Learning-based computer-generated hologram (CGH) demonstrates great potential for real-time high-quality holographic displays. However, real-time 4K CGH generation for 3D scenes remains a challenge due to the computational burden. Here, a variant conventional neural network (CNN) is presented for CGH encoding with learned layered initial phases for layered CGH generation. Specifically, the CNN predicts the CGH based on the input complex amplitude on the CGH plane, and the learned initial phases act as a universal phase for any target images at the target depth layer. These phases are generated during the training process of the coding CNN to further optimize the quality. The CNN is trained to learn encoding 3D CGH by randomly selecting the depth layer in the training process, and contains only 938 parameters. The generation time for a 2D 4K CGH is 18 ms, and is increased by 12 ms for each layer in a layered 3D scene. The average Peak Signal to Noise Ratio (PSNR) of each layer is above 30dB in the depth range from 160 to 210 mm. Experiments verify that our method can achieve real-time layered 4K CGH generation.

Introduction

Computer-generated hologram (CGH) has been actively researched in recent years, owing to its ability to provide ideal depth cues for 3D display applications^1,2. Traditional CGH generation simulates the diffraction from the 3D objects to the CGH plane with a computer, and the complex amplitude is then encoded into the CGH. The encoded CGH can be uploaded onto a spatial light modulator (SLM), which modulates the incident light into the target complex amplitude^3,4. Finally, the 3D scene can be reconstructed through diffraction.
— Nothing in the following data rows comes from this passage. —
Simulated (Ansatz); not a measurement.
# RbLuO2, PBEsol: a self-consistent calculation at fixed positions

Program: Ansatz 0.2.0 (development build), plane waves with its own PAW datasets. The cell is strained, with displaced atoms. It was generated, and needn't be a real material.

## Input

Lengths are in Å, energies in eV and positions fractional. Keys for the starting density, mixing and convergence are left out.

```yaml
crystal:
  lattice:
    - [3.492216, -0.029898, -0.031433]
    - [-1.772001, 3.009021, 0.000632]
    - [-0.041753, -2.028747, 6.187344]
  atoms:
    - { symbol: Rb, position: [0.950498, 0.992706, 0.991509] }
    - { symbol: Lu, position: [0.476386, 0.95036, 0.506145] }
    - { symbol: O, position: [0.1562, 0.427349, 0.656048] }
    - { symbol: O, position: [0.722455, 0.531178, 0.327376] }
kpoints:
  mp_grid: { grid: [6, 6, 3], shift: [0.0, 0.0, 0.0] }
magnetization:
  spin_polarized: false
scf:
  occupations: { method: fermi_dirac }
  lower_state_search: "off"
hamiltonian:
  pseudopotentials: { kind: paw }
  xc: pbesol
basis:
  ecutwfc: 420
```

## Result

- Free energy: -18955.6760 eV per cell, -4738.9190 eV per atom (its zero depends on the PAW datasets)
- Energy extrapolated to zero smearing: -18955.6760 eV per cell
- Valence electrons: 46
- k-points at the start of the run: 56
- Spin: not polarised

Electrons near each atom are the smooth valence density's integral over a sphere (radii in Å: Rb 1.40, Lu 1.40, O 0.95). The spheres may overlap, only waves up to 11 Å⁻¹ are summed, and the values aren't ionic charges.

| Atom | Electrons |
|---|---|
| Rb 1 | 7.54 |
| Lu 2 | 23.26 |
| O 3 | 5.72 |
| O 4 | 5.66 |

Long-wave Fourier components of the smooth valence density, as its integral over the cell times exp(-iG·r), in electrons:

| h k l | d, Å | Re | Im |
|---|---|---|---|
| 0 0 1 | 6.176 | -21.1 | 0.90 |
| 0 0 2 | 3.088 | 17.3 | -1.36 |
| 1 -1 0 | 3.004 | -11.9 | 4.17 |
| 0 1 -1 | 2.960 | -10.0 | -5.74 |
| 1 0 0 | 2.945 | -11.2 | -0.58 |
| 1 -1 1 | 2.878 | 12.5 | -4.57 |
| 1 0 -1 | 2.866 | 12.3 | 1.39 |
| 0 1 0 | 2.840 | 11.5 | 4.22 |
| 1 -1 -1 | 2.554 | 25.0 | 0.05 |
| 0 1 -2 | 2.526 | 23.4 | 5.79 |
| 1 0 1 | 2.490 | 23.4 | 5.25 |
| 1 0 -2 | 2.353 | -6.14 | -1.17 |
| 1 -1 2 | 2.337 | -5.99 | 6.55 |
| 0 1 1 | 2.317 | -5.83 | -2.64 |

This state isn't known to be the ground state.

Many approaches have been proposed to accelerate the CGH generation and improve its quality^5,6,7,8,9. High-quality CGH generation is a time-consuming process, and advances in this area have been achieved by integrating deep learning techniques^10,11,12. Conventional neural networks (CNN), such as U-Net, are ideal for CGH prediction due to their high-resolution and high-speed capabilities¹³. Nonetheless, real-time 4K holographic displays remains a significant challenge for learning-based CGH algorithms due to the high computational burden.

Learning-based CGH algorithms have been used to reconstruct point-based and layer-based scenes in recent research. Neural networks can play different roles in the CGH generation process, either predicting the CGH directly or serving as a module within the traditional CGH generation process.

For point-based reconstruction, precalculated CGH supervision is required in current researches. A RGBD representation is used in Tensor Holography for point-based reconstruction¹⁴. A CNN predicts the complex amplitude in the mid-point wavefront-recording-plane (WRP), which is supervised by the precalculated ones¹⁵. After diffraction calculation from the WRP to the CGH plane, the double-phase method is used for encoding CGH. The point-based reconstruction provides high depth resolution, but pre-calculation of a dataset is required. Enlarging the depth range of reconstruction also requires a larger receptive field to match the physical propagation, and the computation burden is increased if more convolution layers are used.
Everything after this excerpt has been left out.